WBAC Values

Anyone sold to WBAC or Cazoo?

I have a fault on the dash, caused by the brake light (which still passes mot due to being the 3rd light) will they still buy it or is it worth spending the £50 getting it fixed first?

Edit - NVM, gave it a tap and the faults cleared.

I know you've fixed it, but you can update this on their website. Just select the relevant fault and it'll deduct the price. FWIW, it'll definitely be worth getting it fixed (or you know, tapping it).
 
Anyone sold to WBAC or Cazoo?

I have a fault on the dash, caused by the brake light (which still passes mot due to being the 3rd light) will they still buy it or is it worth spending the £50 getting it fixed first?

Edit - NVM, gave it a tap and the faults cleared.

When I sold mine to WBAC they gave the exterior a very thorough check but they never even so much as looked through the window at the interior.

I mentioned this to the guy and he told me they are only told to check the exterior.

Seems odd as the interior could have been wrecked and they wouldn’t have known. Presumably if they eventually notice its not as described they must follow up before paying out.
 
Thanks!

Got it booked in on Sunday for cazoo, they're over a grand more than WBAC.

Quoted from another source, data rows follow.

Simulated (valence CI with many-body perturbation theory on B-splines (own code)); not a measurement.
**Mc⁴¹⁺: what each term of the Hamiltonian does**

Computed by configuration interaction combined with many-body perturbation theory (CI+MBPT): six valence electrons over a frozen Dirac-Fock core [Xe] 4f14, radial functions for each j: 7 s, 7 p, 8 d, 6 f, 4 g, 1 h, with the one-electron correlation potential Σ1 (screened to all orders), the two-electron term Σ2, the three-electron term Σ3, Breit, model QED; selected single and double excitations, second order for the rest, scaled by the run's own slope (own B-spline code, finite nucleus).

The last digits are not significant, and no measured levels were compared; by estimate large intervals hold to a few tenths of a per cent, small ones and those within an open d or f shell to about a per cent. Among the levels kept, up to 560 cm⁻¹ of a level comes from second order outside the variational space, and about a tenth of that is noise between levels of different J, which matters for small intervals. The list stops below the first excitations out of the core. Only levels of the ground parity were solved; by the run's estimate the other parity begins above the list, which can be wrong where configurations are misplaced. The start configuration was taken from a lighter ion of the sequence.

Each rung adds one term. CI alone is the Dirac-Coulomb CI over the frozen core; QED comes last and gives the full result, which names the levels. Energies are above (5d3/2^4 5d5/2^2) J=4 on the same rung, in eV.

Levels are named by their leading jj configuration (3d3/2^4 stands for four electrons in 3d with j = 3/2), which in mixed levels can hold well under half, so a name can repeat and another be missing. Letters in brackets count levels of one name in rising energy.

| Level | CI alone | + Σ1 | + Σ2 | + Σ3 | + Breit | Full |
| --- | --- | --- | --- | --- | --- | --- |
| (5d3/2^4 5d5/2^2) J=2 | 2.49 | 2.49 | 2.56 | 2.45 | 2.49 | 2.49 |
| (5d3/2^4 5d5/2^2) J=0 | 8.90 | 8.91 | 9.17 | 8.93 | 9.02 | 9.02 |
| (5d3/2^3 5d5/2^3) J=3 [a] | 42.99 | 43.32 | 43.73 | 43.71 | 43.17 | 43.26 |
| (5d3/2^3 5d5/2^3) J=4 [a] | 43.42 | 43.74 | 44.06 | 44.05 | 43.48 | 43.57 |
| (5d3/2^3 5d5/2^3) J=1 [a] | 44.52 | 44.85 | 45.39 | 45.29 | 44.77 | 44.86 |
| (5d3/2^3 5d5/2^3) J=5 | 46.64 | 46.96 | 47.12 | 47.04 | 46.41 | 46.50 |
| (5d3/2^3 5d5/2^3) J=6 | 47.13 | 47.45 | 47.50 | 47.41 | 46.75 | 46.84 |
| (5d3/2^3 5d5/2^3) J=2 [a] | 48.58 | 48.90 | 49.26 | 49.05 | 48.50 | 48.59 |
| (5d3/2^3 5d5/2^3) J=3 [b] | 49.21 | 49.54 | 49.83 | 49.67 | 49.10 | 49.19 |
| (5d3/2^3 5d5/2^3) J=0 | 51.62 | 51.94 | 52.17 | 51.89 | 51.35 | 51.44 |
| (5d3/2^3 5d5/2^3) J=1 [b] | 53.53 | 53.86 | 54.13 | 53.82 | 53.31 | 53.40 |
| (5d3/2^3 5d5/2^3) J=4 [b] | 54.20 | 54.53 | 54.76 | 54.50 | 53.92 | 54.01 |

Managed to buy what I was looking for under market value, and sell mine for the same as I bought (if this goes through) minus a few quid. Overall, fairly happy to do a swap and some cash my way.
 
I seem to have moved into profit now on my Lexus NX300h that i bought in June. Paid £26.5k and Motorway are suggesting £28k

Just need this pattern to continue for around 2 years ideally, till i sell and move abroad! :D
 
I seem to have moved into profit now on my Lexus NX300h that i bought in June. Paid £26.5k and Motorway are suggesting £28k

Just need this pattern to continue for around 2 years ideally, till i sell and move abroad! :D


I think worse case we might see a dip over Winter, then come next Spring/Summer prices will go up again and can't see it ending until next Autumn at earliest and may go on longer, there is just no new cars coming so easily due to supply issues and most manufacturers are removing specification from cars to make them ship sooner which makes the 1-3yr examples worth more if they had said options in shortage.
 
I think worse case we might see a dip over Winter, then come next Spring/Summer prices will go up again and can't see it ending until next Autumn at earliest and may go on longer, there is just no new cars coming so easily due to supply issues and most manufacturers are removing specification from cars to make them ship sooner which makes the 1-3yr examples worth more if they had said options in shortage.

Yeah, it doesn't really bother me too much. My expectation was that when i came to sell in ~July 2024 after 3 years it would be worth 15k based on around 3k/yr which seemed sensible. If it ends up anywhere over that i'm going to be happy!
 
If it ends up anywhere over that i'm going to be happy!

Are you though? Because unless your next vehicle is a bicycle you'll still lose out.

I planned to keep my car for 5 years. That point was passed months ago and it was worth thousands more than I projected it would be. Great! Well no, not really, because what I'd intended to replace it with is circa £10k more than it otherwise would have been. So you still lose out. The money I paid for a year old example with 5k on it would now buy me a 3-4 year old car with 40-50k on it. Not very appealing.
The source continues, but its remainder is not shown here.